In my case, I was timing a rehearsal, when it was interrupted – twice. The fancy-pants D600 stopwatch failed me in this simple task.

Single-tasking

A completely unrelated misfeature is that you cannot use the phone for any other function while you are using the stopwatch. Leaving that mode will quietly reset the stopwatch. So be careful not to make any phone calls while you are timing how much you are using the phone… err…

PC-Based Applications

The software that comes with the phone is called Samsung PC Studio 3. Overall, it was the most disappointing part of the package.

After some months experimenting, I now think that the poor utility of this software is enough to damn the D600 phone entirely for people wanting to synch with Outlook. Run away! Save yourselves! Leave me here to die.

I have yet to look at the third-party alternatives, but I will be doing that soon – this software is so broken.

Samsung PC Studio 3 successfully upgraded itself from the web, which was nice. It looks very swish, if that is what you consider important.

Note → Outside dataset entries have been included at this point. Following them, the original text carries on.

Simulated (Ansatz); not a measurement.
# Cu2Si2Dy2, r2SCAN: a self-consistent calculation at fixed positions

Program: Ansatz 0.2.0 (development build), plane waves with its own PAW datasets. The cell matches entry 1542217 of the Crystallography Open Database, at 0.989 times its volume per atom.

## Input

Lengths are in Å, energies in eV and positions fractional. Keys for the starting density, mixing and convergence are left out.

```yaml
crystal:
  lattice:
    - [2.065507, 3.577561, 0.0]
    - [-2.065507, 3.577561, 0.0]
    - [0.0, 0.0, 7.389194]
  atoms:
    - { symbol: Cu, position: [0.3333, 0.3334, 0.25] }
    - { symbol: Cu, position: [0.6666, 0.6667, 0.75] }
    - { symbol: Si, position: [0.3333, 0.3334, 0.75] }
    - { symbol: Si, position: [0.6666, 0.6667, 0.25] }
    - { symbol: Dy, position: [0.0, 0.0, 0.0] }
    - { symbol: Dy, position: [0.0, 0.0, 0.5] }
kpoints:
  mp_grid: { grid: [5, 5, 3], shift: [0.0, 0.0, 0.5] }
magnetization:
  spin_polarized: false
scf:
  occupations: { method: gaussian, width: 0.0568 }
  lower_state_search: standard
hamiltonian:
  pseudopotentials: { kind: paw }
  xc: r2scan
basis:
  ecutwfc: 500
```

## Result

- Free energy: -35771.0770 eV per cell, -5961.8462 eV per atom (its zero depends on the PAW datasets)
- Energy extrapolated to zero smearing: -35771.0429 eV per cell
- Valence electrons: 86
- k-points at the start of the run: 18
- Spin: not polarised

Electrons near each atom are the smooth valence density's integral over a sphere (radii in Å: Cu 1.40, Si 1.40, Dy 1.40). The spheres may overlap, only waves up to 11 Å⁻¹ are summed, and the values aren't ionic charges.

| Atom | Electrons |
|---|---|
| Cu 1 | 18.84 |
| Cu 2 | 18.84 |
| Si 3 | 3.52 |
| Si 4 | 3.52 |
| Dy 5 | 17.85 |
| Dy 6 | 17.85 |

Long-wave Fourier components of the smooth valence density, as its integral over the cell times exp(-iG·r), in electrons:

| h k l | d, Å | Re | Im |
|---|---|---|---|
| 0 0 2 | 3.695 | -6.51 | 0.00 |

It took a few tries to install and it has crashed a few times in the first session.

The physical interface is slow. I haven’t timed it, but the MP3 upload isn’t that much faster than 1x! To upload a 30 minute podcast took on the order of 30 minutes!

After some discussion in the comments, I timed this more accurately. 90 minutes of music took 20 minutes to upload. That’s about 4.5x. Of course, the compression rate is a major factor in this metric, making it largely meaningless. Furthermore, using the phone as a memory stick is a lot faster than the proprietary interface.

The sync program can’t handle multiple Outlook profiles. It assumes the current profile is the one it should use.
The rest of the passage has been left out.